Massive Attack pull out of gig in Georgia in solidarity with protesters

Massive Attack pull out of gig in Georgia in solidarity with protesters

British band Massive Attack have pulled out of a concert in Georgia’s capital, Tbilisi, in protest against the government’s “attack on basic human rights”.

The decision to cancel the performance at the Black Sea Arena was first announced by organisers, who claimed that it had been made due to “unforeseen circumstances”.

In a statement issued a few hours later on Wednesday, the trip-hop band clarified that they feared appearing in Georgia would be seen as an endorsement of the country’s political leadership.

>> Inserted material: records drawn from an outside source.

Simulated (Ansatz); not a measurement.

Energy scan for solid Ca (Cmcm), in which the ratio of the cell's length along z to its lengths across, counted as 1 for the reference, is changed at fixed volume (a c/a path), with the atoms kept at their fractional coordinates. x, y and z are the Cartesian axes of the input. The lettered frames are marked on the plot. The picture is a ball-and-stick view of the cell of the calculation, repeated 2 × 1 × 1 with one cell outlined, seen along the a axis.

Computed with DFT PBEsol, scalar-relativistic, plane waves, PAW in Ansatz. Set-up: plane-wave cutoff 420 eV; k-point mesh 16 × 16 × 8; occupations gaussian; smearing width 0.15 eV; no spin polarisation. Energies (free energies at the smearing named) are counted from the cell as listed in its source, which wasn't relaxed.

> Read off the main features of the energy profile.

Hundreds of thousands of people have massed outside Georgia’s parliament in recent months to protest against a “foreign agents” law. It obliges media and civil society organisations with over 20% of their revenues from abroad to register as “organisations serving the interests of a foreign power”.

The legislation has been described by Brussels as an obstacle to Georgia’s accession to the European Union. The US state department has also raised its concerns that the “Kremlin-inspired law” is evidence that the country’s government is realigning with Moscow three decades after the collapse of the Soviet Union.

Those protesting against the law have been seized off the streets and political opponents have been beaten by both police officers and unidentified gangs.

Critics at home and abroad have been further alarmed this month by a draft law that would prevent same-sex marriages from being registered and ensure that only “heterosexuals” could adopt children.

At the same time, references to LGBTQ+ people would be erased from public spaces under the draft legislation, and schools would be banned from making available information that supposedly “promotes belonging to the opposite sex, same-sex relations or incest”.

In their statement, Massive Attack said that they could not continue with the concert due to take place on 28 July.

They wrote: “At this moment, performing at the state-owned Black Sea Arena could be seen as an endorsement of their violent crackdown against peaceful protests and civil society.

“Beatings, arrests, threats and violence against peaceful protesters, activists and opponents, along with laws smearing civil society and denying LGBTI rights, go against everything we stand for.”

The Bristol band added that they stood in “solidarity with peaceful protesters in Georgia defying state violence and feel that it is their voices that need to be heard and their struggle that needs to be under the international spotlight”.

Organisers of the event said ticket holders would be refunded.